Dir. Aleksander Ford, Poland, 1960, 172 mins, in Polish with subtitles
Cast: Mieczyslaw Kalenik, Urszula Modrzynska, Grazyna Staniszewska, Andrzej Szalawski, Henryk Borowski
Review by Colin Dibben
Zbyszko (Kalenik) is a young, rural, medieval, Polish nobleman. He falls in love with Danusia (Staniszewska), whose father (Szalawski) has gone outlaw after the German knights of the Teutonic Order killed his wife. The knights claim to be doing the Pope’s work and lord it over the kings of the region. But their intrigue and powerplays and violence are about to lead them into a great battle for the heart and soul of Poland.
Director Ford is fond of long, close-up tracking shots over milieus like forest army camps, castle feasts and lowdown inns, and they are the best thing here. A very nicely edited montage sequence at the beginning of the film gives the discerning viewer expectations that the rest of the film fails to live up to. It is cheesy and stodgy throughout, without any of the audacious undercuttings of drama that marked another Polish blockbuster, Pharoah, a few years later.

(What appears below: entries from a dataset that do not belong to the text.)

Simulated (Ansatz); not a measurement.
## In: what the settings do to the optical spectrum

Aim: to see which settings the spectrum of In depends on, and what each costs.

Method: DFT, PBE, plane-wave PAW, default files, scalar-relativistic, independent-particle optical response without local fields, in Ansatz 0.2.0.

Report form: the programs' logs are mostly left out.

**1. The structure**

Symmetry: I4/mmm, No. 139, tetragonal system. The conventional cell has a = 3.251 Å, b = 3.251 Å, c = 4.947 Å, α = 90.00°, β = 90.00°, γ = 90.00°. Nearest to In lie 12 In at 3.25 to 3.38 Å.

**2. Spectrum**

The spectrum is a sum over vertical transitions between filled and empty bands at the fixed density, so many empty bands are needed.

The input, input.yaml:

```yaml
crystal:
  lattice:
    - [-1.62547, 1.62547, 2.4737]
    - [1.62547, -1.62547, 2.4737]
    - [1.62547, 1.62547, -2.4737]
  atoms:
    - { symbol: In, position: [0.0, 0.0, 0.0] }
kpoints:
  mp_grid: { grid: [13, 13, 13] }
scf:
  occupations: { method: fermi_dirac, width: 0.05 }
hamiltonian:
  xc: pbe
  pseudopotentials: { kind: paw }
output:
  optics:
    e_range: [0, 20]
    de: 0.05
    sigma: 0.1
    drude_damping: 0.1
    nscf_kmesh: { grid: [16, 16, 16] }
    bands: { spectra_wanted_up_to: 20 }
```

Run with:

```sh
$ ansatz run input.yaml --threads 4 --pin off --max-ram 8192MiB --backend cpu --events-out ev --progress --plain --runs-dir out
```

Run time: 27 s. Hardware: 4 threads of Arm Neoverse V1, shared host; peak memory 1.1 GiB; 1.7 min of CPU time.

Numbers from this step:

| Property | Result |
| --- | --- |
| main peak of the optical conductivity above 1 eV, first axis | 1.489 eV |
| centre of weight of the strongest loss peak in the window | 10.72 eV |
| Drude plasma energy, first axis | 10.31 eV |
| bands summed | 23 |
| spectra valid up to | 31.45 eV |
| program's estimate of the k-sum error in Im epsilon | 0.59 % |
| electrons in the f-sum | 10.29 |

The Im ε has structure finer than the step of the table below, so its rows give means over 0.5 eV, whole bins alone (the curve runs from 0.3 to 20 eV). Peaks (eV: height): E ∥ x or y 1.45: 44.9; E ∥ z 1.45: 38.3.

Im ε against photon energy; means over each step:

All the actors look like they are just delivering lines, none of them come alive in any way – or otherwise suggests a meta-angle to the events on screen. I suspect this didn’t even work well at the time as propaganda – the history at times of both setting and production was just too complex.
Things look pretty good in this 2K restoration, but that only accentuates that the whole thing looks like a dull Technicolor Hollywood medieval drama – just made in Poland.
Knights of the Teutonic Order is out on Blu-ray on 23 February 2026.